Some books catch my attention and I’m not sure why. Knowing myself, the title When Autumn Leaves, invoking my favorite time of year with its intriguing syntax, probably did it. I’m always on the lookout for books that capture the spirit of autumn. Although she’s quite well known as a lyricist, Amy S. Foster’s name wasn’t familiar to me. The cover looked autumnal and I knew it was about witches. It came out quite a few years ago, so my recollection of why I’d marked it then had faded by the time I finally got to it. The title is a play on both autumn and leaves. The main character of the ensemble cast is Autumn and knowing that changes leaves from those on a tree to a verb of action. I’ll try not to put any spoilers here since there’s plenty to say without giving away the ending.
Autumn is a good witch. Well, the book doesn’t out and say so directly. Being magical realism there’s some room for interpretation. She’s the matriarch of Avening, an island city off the west coast. Those drawn to Avening tend to have some kind of magical powers, whether or not they know of them. The story unveils the various women coming to be aware of their special talents, but generally they’re unsure what to do with or about them. Autumn is the one to help them. She’s been in Avening as long as anyone can remember, but, as the novel opens, she learns it’s her time to leave (thus the title).

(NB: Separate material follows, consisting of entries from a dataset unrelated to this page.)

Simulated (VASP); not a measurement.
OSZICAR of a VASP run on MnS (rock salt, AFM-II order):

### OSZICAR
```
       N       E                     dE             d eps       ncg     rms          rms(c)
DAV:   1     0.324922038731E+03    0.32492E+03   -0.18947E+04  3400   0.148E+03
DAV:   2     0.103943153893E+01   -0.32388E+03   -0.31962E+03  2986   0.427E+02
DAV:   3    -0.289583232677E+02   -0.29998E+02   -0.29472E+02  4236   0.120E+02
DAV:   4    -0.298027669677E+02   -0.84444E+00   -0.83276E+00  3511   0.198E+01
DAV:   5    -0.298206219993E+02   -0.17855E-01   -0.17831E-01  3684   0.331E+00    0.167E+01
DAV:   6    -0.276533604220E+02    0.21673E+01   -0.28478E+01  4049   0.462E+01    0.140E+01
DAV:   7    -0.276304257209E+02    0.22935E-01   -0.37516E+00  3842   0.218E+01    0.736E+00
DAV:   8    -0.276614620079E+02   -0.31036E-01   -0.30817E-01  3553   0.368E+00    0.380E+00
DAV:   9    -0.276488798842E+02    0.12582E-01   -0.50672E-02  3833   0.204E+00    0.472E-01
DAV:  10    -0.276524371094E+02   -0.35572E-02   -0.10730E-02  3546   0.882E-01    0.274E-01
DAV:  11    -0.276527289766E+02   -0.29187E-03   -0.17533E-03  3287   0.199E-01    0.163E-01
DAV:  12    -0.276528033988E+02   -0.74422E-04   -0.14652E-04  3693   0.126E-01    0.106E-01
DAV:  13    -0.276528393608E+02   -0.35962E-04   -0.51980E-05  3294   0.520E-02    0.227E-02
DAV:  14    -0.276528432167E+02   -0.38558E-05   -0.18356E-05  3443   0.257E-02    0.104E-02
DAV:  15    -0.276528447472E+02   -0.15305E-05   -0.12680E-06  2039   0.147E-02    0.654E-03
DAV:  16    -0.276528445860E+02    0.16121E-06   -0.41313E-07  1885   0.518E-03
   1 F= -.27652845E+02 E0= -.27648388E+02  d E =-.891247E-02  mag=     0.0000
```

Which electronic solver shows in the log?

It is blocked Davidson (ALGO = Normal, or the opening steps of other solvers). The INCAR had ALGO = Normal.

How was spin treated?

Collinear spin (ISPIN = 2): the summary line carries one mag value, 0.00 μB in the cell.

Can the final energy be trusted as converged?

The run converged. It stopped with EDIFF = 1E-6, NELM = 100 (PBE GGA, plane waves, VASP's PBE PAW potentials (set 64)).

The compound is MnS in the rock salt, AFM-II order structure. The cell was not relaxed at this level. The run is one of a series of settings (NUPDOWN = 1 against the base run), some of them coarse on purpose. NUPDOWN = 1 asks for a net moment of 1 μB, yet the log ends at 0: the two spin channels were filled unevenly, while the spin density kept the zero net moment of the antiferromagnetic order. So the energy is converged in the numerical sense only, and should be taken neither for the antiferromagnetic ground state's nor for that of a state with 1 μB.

Before she can go, however, Autumn has to select a replacement. This is what introduces us to the various characters in the story. We hear of the magical powers of some of the thirteen in quite a bit of detail, and others more incidentally. Many of them don’t know they have these powers. They know there’s something special about Avening and that they were drawn there, but they don’t know why. So it’s a tale of female discovery. Some of the vignettes are difficult to read, dealing with serious subjects, but they reflect realities in women’s lives. It’s not really an autumnal story, spinning as it does through the wheel of the year, beginning with the winter solstice and ending up at Samhain. It doesn’t dwell on Halloween, however. It’s much more a character-driven story. It creates a wondering image of Avening and what might happen if women were in charge. And in that respect it’s very compelling indeed.